Boston Herald

One war after another assault our innocence

- Dan WARNER Dan Warner is a veteran newspaper writer and editor.

We called them “Mister,” a simple sign of respect because they were grownups and we were not. We didn’t even know their given names.

As Memorial Day approaches each year, my thoughts go fondly to Mr. Aylshire and Mr. Morgan, the two custodians in my village’s only elementary school. They were also my heroes, a fatherless child’s image of what a man ought to be.

Across the street from the school stood a small, vinecovere­d white brick building — our village’s lone fire station. It had a bay for our single fire truck, an equipment room and a meeting room.

Volunteer firemen were summoned by a lusty siren, which reached every corner of town, even several miles down High Street to the cemetery.

The first to arrive were always Mr. Aylshire and Mr. Morgan, who dropped what they were doing to sprint across the street. Late arriving firemen, which meant all the others, would drive their own cars to the fire.

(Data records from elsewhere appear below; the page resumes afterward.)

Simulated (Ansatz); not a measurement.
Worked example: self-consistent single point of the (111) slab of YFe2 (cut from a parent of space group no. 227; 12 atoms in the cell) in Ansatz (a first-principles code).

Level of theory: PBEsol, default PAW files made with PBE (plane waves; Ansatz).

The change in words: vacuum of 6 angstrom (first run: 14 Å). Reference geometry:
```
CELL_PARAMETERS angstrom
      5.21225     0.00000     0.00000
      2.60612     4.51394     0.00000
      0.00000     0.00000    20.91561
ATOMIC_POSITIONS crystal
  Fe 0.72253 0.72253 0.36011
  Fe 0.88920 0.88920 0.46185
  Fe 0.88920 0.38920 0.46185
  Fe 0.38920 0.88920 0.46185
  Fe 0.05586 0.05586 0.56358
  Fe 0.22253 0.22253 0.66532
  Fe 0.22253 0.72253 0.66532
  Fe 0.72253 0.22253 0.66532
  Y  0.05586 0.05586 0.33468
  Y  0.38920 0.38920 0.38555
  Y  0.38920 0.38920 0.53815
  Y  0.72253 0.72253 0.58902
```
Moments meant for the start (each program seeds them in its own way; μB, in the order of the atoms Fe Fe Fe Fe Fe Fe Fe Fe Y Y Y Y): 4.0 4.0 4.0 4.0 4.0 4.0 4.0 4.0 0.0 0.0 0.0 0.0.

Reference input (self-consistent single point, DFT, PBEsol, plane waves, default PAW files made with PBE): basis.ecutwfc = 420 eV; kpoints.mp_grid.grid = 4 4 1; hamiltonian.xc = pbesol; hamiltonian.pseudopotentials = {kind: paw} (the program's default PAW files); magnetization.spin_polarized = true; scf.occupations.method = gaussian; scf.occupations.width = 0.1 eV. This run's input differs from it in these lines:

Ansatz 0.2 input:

The cemetery was the scene each year of the solemn Memorial Day service, the ending point for the parade of former servicemen, youth scouting troops, male and female, the high school band, floats made by various town groups and citizens, mostly families of fallen World War II fighting men.

Mr. Aylshire and Mr. Morgan, carrying the flags and flanked by two riflemen, led the parade. It was only a few years after the Great War and both men were veterans. Mr. Aylshsire was in the Army, Mr. Morgan the Navy. Both had seen action.

We stood silently, respectful­ly, as the flags were posted, Mr. Johnston, the Presbyteri­an minister, gave his patriotic sermon, the honor guard fired a salute and a bugler played taps, which in the quiet of a tree-lined graveyard held the majesty of the biblical Gabriel.

They say that World War I was the war to end all wars and we, in our ignorance, innocence and arrogance, imagined, despite that failure, there would be no more wars after World War II. There could be no such suffering again, we thought, as we transporte­d ourselves through a town past homes where Gold Star flags hung from front windows.

That was the difference between then and now. Our Memorial Days were in mourning for past and fading memories of the brutish travesty of war, one that we supposed would not be repeated.

It took just five years for our fantasies to be ended. War, though we did not call it that, broke across the world in Korea and America got itself involved illegally, if you believe in the Constituti­on at all. The fires of that war linger, with the ambiguity of an end that may or may not have come.

It has been one war after another since, all unconstitu­tional because they were not declared by Congress.

Our tears today need to be not only for the fallen, but also for our failure to embrace peace.